On Tue, Sep 01, 2020 at 06:34:26AM +0100, Christoph Hellwig wrote:
> On Mon, Aug 31, 2020 at 08:48:37PM +0100, Matthew Wilcox wrote:
> > static void iomap_read_end_io(struct bio *bio)
> > {
> >         int i, error = blk_status_to_errno(bio->bi_status);
> > 
> >         for (i = 0; i < bio->bi_vcnt; i++) {
> >                 struct bio_vec *bvec = &bio->bi_io_vec[i];
> 
> This should probably use bio_for_each_bvec_all instead of directly
> poking into the bio.  I'd also be tempted to move the loop body into
> a separate helper, but that's just a slight stylistic preference.

Ah, got it.

> >                 size_t offset = bvec->bv_offset;
> >                 size_t length = bvec->bv_len;
> >                 struct page *page = bvec->bv_page;
> > 
> >                 while (length > 0) { 
> >                         size_t count = thp_size(page) - offset;
> >                         
> >                         if (count > length)
> >                                 count = length;
> >                         iomap_read_page_end_io(page, offset, count, error);
> >                         page += (offset + count) / PAGE_SIZE;
> 
> Shouldn't the page_size here be thp_size?

No.  Let's suppose we have a 20kB I/O which starts on a page boundary and
the first page is order-2.  To get from the first head page to the second
page, we need to add 4, which is 16kB / 4kB, not 16kB / 16kB.

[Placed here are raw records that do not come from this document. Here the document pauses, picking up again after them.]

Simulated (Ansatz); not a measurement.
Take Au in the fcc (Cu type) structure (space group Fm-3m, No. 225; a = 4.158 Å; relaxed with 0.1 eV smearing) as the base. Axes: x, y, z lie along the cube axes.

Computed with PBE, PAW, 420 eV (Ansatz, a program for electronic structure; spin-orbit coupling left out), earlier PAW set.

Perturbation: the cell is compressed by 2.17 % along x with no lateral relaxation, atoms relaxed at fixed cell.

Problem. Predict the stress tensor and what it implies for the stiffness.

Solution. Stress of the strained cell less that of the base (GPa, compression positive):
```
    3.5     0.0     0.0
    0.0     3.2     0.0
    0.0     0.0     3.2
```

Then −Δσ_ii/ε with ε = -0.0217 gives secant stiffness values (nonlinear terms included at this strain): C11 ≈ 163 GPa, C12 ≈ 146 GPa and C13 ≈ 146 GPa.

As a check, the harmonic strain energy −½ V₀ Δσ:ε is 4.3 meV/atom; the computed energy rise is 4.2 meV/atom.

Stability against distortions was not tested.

> > Maybe I'm missing something important here, but it's significantly
> > simpler code -- iomap_read_end_io() goes down from 816 bytes to 560 bytes
> > (256 bytes less!) iomap_read_page_end_io is inlined into it both before
> > and after.
> 
> Yes, that's exactly why I think avoiding bio_for_each_segment_all is
> a good idea in general.

I took out all the attempts to cope with insane bv_offset to compare like
with like and I got the bio_for_each_thp_segment_all() version down to
656 bytes:

@@ -166,21 +166,15 @@ static inline void bvec_thp_advance(const struct bio_vec *
bvec,
                                struct bvec_iter_all *iter_all)
 {
        struct bio_vec *bv = &iter_all->bv;
-       unsigned int page_size;
 
        if (iter_all->done) {
                bv->bv_page += thp_nr_pages(bv->bv_page);
-               page_size = thp_size(bv->bv_page);
                bv->bv_offset = 0;
        } else {
-               bv->bv_page = thp_head(bvec->bv_page +
-                               (bvec->bv_offset >> PAGE_SHIFT));
-               page_size = thp_size(bv->bv_page);
-               bv->bv_offset = bvec->bv_offset -
-                               (bv->bv_page - bvec->bv_page) * PAGE_SIZE;
-               BUG_ON(bv->bv_offset >= page_size);
+               bv->bv_page = bvec->bv_page;
+               bv->bv_offset = bvec->bv_offset;
        }
-       bv->bv_len = min(page_size - bv->bv_offset,
+       bv->bv_len = min_t(unsigned int, thp_size(bv->bv_page) - bv->bv_offset,
                         bvec->bv_len - iter_all->done);
        iter_all->done += bv->bv_len;

> And yes, eventually bv_page and bv_offset should be replaced with a
> 
> 	phys_addr_t		bv_phys;
> 
> and life would become simpler in many places (and the bvec would
> shrink for most common setups as well).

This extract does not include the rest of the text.